With questions contributed from 150 friends, family, colleagues, admirers and critics, including Mary Quant, Nicholas Serota and Barry Humphries, there is a lot of glorious bitching in this book, particularly when the questioner rattles Conran – the boss of Ikea, Ingvar Kamprad, for instance whom Conran slaps down with the comment: “As you believe that you can only do one thing properly, perhaps you’d like me to run Habitat again?” Can’t come soon enough, the place has become so lifeless. And this is really the crux of the book – Habitat, the store of the Sixties, living proof that good design at reasonable cost was available to all, from the drawing board, via manufacturing to the shop floor.

Considered by Conran to be his greatest achievement, his biggest disappointment is… “that I no longer run Habitat. I regret having to give it up as one of the prices I paid to extricate myself from Storehouse”. This was the lamentable Habitat-Mothercare merger with British Home Stores, with the aim of producing intelligently designed products for the mass market.

Several years of acrimony and frustration later… “that particular dream came to an end”, says Conran.

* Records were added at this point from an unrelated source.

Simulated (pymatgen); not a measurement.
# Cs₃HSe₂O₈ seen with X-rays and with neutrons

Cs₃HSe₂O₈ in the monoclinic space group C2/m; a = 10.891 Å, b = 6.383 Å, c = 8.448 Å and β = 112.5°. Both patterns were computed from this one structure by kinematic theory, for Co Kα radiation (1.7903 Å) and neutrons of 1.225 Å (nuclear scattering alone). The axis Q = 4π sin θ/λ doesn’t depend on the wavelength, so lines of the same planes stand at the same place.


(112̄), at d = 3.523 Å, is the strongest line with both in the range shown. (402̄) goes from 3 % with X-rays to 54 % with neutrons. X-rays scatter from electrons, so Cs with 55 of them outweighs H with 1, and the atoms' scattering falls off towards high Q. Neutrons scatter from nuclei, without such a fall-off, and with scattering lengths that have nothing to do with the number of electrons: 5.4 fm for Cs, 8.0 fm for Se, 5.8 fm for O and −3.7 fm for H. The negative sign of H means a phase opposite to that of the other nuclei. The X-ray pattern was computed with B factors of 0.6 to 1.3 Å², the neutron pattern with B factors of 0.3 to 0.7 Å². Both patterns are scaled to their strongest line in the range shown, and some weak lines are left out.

But then came another challenge, his restaurants. The chapters cover Conran’s early years, Habitat, the Conran Design Group, Storehouse to Butlers Wharf, Restaurants, Design and a probing warts and all self portrait. Now 70 and still full of the fizz he so admires in others, the restless and difficult Conran, described as a symbol of “human vanity and futility” by one rude questioner, fires up ever more projects. As Jonathan Meades, described by Conran in his bibliography as a “crude restaurant critic”, comments on Conran: “He, more than anyone, has changed British taste over the past 40 years. Think what people’s houses looked like in the ’50s.” One wonders just what has been Mr Bayley’s own life-enhancing contribution in this or any other arena?